The DLX Processor

For this class, you'll be designing a processor that implements a subset of the DLX instruction set. This subset was chosen to keep the project simple, allowing undergraduates complete the design in a single semester. Nevertheless, this processor has most of the ingredients of a "real" CPU. By the end of the semester, you'll be able to run simple programs on the processor, allowing you to observe the internal operations of a CPU as it executes instructions. This project may seem large at first; that's because you're getting the entire description all at the start of the semester. There will be checkpoints throughout the semester, giving you opportunities to make sure you're on the right track. As you'll see, this project can be broken down into several smaller parts, each of which is small enough to complete in a few weeks.

Overview

The DLX processor uses a load-store architecture similar to that of the MIPS processor we'll be discussing in class. As with the MIPS processor, all DLX instructions are 32 bits long. This decision makes the design considerably easier - fetching an instruction is merely a matter of reading the next 4-byte word from memory.

The DLX processor has 32 registers, each of which is 32 bits long. However, two of these registers are reserved for special purposes. Register 0 always contains zero. It can be used as a source operand whenever zero is needed, and stores to it have no effect. Register 31 is reserved for use by some DLX instructions, as will be described shortly. DLX also has a 32 bit program counter.

Instruction Set

Instruction Formats

There are three instruction formats in DLX: R-type, I-type, and J-type. All instruction formats must specify an opcode; however, the other information in the instruction varies by format. R-type (register) instructions specify three registers in the instruction - two source registers and one destination register. I-type (immediate) instructions specify one source register, one destination register, and a 16-bit immediate value that is sign-extended to 32 bits before it's used. J-type (jump) instructions consist of just the opcode and a 26 bit operand, which is used to calculate the destination address.

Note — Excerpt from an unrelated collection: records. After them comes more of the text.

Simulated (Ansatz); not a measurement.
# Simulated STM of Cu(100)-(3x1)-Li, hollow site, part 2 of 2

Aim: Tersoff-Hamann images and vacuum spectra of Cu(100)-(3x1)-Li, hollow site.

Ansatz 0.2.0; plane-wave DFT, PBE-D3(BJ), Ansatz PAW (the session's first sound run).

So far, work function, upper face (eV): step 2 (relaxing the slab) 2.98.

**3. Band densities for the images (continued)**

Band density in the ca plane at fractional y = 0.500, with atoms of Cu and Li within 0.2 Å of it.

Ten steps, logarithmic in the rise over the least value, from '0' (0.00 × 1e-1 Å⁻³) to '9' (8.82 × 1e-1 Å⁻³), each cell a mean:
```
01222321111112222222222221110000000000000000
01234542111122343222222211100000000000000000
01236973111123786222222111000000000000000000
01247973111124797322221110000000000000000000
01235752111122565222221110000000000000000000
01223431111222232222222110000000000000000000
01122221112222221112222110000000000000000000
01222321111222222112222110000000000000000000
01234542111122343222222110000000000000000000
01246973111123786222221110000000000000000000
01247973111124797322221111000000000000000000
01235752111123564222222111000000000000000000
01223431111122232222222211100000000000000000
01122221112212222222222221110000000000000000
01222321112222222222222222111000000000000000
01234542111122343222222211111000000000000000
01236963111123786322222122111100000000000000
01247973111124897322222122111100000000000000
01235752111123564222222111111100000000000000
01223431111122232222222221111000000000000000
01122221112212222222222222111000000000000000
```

These three instruction formats are summarized in this table:

Format Bits

31 26 25 21 20 16 15 11 10 6 5 0

R-type 0x0 Rs1 Rs2 Rd unused opcode

I-type opcode Rs1 Rd immediate

J-type opcode value

Format	Bits
	31 26	25 21	20 16	15 11	10 6	5 0
R-type	0x0	Rs1	Rs2	Rd	unused	opcode
I-type	opcode	Rs1	Rd	immediate
J-type	opcode	value

Instructions

This table lists the instructions that your implementation of DLX must support. The ``real'' DLX includes additional instructions, including some to support floating point calculations. These were left out to simplify implementation. NOTE: the operations for each opcode are specified using C syntax and operators. All immediate values are padded with zeros on the left unless indicated by extend(), in which case they are padded with copies of the left-most bit in the immediate value. Also, some instructions don't use all of the fields available for the format.

Instr. Description Format Opcode Operation (C-style coding)

ADD add R 0x20 Rd = Rs1 + Rs2

ADDI add immediate I 0x08 Rd = Rs1 + extend(immediate)

AND and R 0x24 Rd = Rs1 & Rs2

ANDI and immediate I 0x0c Rd = Rs1 & immediate

BEQZ branch if equal to zero I 0x04 PC += (Rs1 == 0 ? extend(immediate) : 0)

BNEZ branch if not equal to zero I 0x05 PC += (Rs1 != 0 ? extend(immediate) : 0)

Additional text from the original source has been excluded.